Valérie Trierweiler ‘has caused nothing but trouble since becoming first lady’


Valérie Trierweiler’s boss says she has caused “nothing but trouble” at the magazine where she works since becoming France’s first lady, according to a new book.

 Arnaud Lagardère, billionaire owner of Paris Match, the glossy weekly, allegedly viewed the 47-year-old divorcee as “an unpinned grenade” whose contract he did not wish to renew at the end of the year.

The comments come from a new biography on the controversial 51-year old arms and media tycoon by journalist Jacqueline Remy, extracts of which were published in Marianne magazine yesterday.

In Arnaud Lagardère, The Heir Who Wanted To Live His Life, Remy said she asked him whether having the French first lady as an employee was a benefit.

“Are you kidding?” he is quoted as replying. “Up until now, she’s caused us nothing but trouble!”

Mr Lagardère is cited as saying in June that her contract would not be renewed when it expired at the end of the year. He justified his decision by saying he wanted “to avoid any conflict of interest” between her journalistic activities and role as President François Hollande’s partner.
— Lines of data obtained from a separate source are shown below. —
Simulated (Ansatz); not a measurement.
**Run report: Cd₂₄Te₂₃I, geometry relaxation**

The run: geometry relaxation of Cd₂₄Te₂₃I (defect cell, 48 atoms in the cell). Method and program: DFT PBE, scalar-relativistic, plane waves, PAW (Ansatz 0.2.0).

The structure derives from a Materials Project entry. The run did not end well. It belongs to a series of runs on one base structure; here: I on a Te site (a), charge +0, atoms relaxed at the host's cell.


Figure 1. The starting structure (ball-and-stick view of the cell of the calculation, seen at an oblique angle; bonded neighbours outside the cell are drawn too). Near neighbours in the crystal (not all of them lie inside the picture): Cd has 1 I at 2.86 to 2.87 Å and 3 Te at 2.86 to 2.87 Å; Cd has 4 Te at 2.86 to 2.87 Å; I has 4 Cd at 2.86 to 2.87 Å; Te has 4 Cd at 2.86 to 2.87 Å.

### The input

The comments were made just weeks after Miss Trierweiler had attacked her own magazine for putting her picture on its front cover without informing her first and calling her Mr Hollande’s “charming asset”.

After publicly branding her employer “sexist”, she is said to have fired off a threatening message to Mr Lagardère and his media chief warning: “We won’t be doing any more articles with the group.” The implication was that Mr Hollande would blackball Paris Match.

Despite the row, Mr Lagardère later changed his mind over not renewing Miss Trierweiler’s contract, agreeing to keep her on after Mr Hollande assured him that “she isn’t really a first lady”, according to the book.

Miss Trierweiler, a one-time political journalist who met Mr Hollande while covering his Socialist party, now only writes a literary column in Paris Match.

Mr Lagardère is known to be close to former president Nicolas Sarkozy, and is said to have dismissed his former editor after he used photos of Mr Sarkozy’s second wife Cecilia and her lover Richard Attias in New York on the front cover.

The latest negative comments are the last thing Miss Trierweiler needs as she tries to rebuild her battered reputation after months of controversy that have seen her popularity plummet.

Just weeks after Mr Hollande took office, his girlfriend sparked outrage by tweeting her support for a candidate standing in parliamentary elections against Ségolène Royal, the mother of the president’s four children.

Miss Royal lost the election and blamed Miss Trierweiler for wrecking her political career.

Jean-Marc Ayrault, the prime minister, told Miss Trierweiler that she should “know her place” and Mr Hollande’s four children refused to talk to her anymore.

Mr Hollande publicly rebuked her tweet in July, saying: “I am for a clear distinction between public and private life. I believe private matters should be regulated in private and I have asked those close to me to respect this.”

She has said she “deeply regrets” the tweet, but has come in for more criticism in a slew of biographies – the most recent which claims she was in a ménage à trois with Mr Hollande and a former Right-wing minister while married.

Another book by journalist Anna Cabana called Between a Rock and Hard Place (Entre Deux Feux) describes Miss Trierweiler as being “a cocktail of jealousy, vengeance and political calculation”.

Her predecessor Carla Bruni-Sarkozy last month advised her to marry Mr Hollande and become his “legitimate wife”, saying it would make her role easier.

She also criticised her decision to remain a journalist, saying: “(Journalism) is supposed to be a counter-power – that’s even one of its prime purposes to me.”